Penn says he got to Haiti a week after the earthquake and set up a nongovernmental organization. He is sleeping among the 40,000 people in this camp.

"There's not nearly enough tents here for four to six people, families or more," he says. "Not a healthy place for kids to be, and we're going to have incredible problems when the rains come. So we're doing all we can in that effort."

Penn says that when he saw the earthquake, he remembered Hurricane Katrina in New Orleans and how much help was needed then. So this time, he made contact right away with the U.S. Army.

"They needed help and said so, and so we were able to have a great collaboration with them," he says. "It built very quickly when I told a friend of mine who's a businesswoman of our intentions to come down, just a few of us. She then seeded us some initial funds that got us on our feet here ... and so here we are."

The doctors and nurses working in this camp wear T-shirts and hats that bear the acronym of the group Penn and his partner have set up: Jenkins-Penn Haitian Relief Organization.

The camp where Penn is staying is also known as the "golf course camp," because it sits on what used to be the country club.

Right now, Penn says, his biggest concern is relocating the thousands of people who live here before the rains hit.
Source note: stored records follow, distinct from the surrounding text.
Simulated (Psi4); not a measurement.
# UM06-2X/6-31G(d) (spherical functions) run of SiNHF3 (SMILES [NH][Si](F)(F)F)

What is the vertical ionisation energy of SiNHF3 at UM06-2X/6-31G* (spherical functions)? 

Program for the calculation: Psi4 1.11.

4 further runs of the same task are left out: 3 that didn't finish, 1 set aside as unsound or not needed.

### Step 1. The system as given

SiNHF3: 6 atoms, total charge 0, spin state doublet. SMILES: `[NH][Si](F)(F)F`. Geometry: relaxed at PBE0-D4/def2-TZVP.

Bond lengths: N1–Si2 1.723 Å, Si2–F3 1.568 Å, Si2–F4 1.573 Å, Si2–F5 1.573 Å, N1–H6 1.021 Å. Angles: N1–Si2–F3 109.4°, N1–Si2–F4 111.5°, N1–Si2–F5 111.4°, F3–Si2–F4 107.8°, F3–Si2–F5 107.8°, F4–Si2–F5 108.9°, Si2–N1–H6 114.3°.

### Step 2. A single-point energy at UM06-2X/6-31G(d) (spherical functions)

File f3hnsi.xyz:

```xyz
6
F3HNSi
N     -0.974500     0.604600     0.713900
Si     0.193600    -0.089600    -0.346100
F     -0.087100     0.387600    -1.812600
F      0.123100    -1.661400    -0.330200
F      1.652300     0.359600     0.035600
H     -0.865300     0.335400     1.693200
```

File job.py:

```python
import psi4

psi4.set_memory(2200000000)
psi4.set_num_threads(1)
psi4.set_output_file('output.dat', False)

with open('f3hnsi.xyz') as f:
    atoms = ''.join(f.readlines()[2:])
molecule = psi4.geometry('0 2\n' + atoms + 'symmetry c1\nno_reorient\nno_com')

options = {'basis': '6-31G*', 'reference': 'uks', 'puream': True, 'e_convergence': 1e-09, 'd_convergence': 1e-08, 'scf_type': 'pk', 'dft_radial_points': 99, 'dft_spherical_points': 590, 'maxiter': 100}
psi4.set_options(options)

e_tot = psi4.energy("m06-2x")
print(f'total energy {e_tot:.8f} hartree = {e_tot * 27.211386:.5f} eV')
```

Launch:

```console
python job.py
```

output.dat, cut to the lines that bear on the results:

"These tents will be likely washed away," he says. "The stakes that hold them in are going to be torn up by the water. And before that happens, the water comes straight under the tents immediately, and they become just mud baths."

I asked Penn what he has taken away from his time in Haiti.

"Well, it's exhausting," he laughed. "But I don't know. That's something to be digested later."

As I was leaving, I asked one of the residents of the camp what he thought about Penn. He said he has never seen any of the actor's movies. But he really appreciates all of Penn's help.